Take my most recent revision of my novel. When I opened the manuscript sent back to me by my agent, Sarah Heller, with line edits, it looked like half of it was gone. Red lines through close to 80 pages told me that no matter how delicious or pretty, what I deemed sophisticated turns of phrase, incandescent imagery, and character-rich spates of dialogue did not advance the story.  "Nothing has happened by page 150," Sarah told me. "Young adults don't give a s*** about this scene, that bit, this part.."

I'm an abuser of the editorial comment. I must be contained, if not squeezed into silence. What was it I was preaching in 2008 about my art of editorializing?

So I opened a new Word doc titled "Excess" (I have one for every manuscript of a short story and as many of these as there are drafts of a novel) and dumped about 75 pages of pulp there.

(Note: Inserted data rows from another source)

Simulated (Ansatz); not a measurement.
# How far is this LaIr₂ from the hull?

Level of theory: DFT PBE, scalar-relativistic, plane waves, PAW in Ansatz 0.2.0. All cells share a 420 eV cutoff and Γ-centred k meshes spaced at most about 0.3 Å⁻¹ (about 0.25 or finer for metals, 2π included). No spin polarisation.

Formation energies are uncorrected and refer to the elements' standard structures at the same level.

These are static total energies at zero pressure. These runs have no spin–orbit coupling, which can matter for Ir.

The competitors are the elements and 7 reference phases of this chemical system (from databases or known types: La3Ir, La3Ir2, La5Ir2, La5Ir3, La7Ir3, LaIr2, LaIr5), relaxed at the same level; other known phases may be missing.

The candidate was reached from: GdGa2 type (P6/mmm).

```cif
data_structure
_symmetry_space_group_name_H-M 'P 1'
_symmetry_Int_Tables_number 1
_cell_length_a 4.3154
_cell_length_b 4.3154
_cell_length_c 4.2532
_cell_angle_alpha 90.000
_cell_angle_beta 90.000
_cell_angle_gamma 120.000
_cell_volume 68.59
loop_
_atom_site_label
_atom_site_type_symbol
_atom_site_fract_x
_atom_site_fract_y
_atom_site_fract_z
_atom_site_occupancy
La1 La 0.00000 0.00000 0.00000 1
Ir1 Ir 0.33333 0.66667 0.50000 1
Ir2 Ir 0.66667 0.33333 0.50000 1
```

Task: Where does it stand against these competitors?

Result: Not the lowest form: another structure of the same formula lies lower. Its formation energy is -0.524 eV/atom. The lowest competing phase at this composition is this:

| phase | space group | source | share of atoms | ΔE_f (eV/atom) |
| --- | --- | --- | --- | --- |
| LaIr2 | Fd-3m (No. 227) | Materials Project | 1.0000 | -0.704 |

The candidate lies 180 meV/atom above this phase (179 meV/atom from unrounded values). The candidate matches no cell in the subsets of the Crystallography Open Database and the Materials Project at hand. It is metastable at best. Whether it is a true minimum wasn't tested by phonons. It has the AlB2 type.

Pulp includes those "telling" words and phrases--lines I deemed witty that only emphasized a point already made. Sarah showed me how I'd already shown things, that the reader gets it, and momentum slows when the supposed darlings stay. My eyes began to see where whole pages were fluff in the way of people getting the story.

Because this was round three for me with agent edits and draft 20-something since I began the novel in December 2009, I felt confident--more like machine than weak, defensive, and emotional writer. In this equation I have become the juicer and though I'm not as sleek or efficient as a Breville, I could juice out a draft worthy of a next read.

Some passages I couldn't part with and my head found a way to make them advance the story (we hope). If Sarah needs to cross through them a second time, then so be it. What is nutritious is in the eye of the agent and the market. YA wants under 75,000 words; YA wants page-turner; YA wants youth focus, not adult focus. My agent pared away the rind and leaves and stalks that I think make fruit oh so pretty.  Because of teen taste. Because we want to sell this thing.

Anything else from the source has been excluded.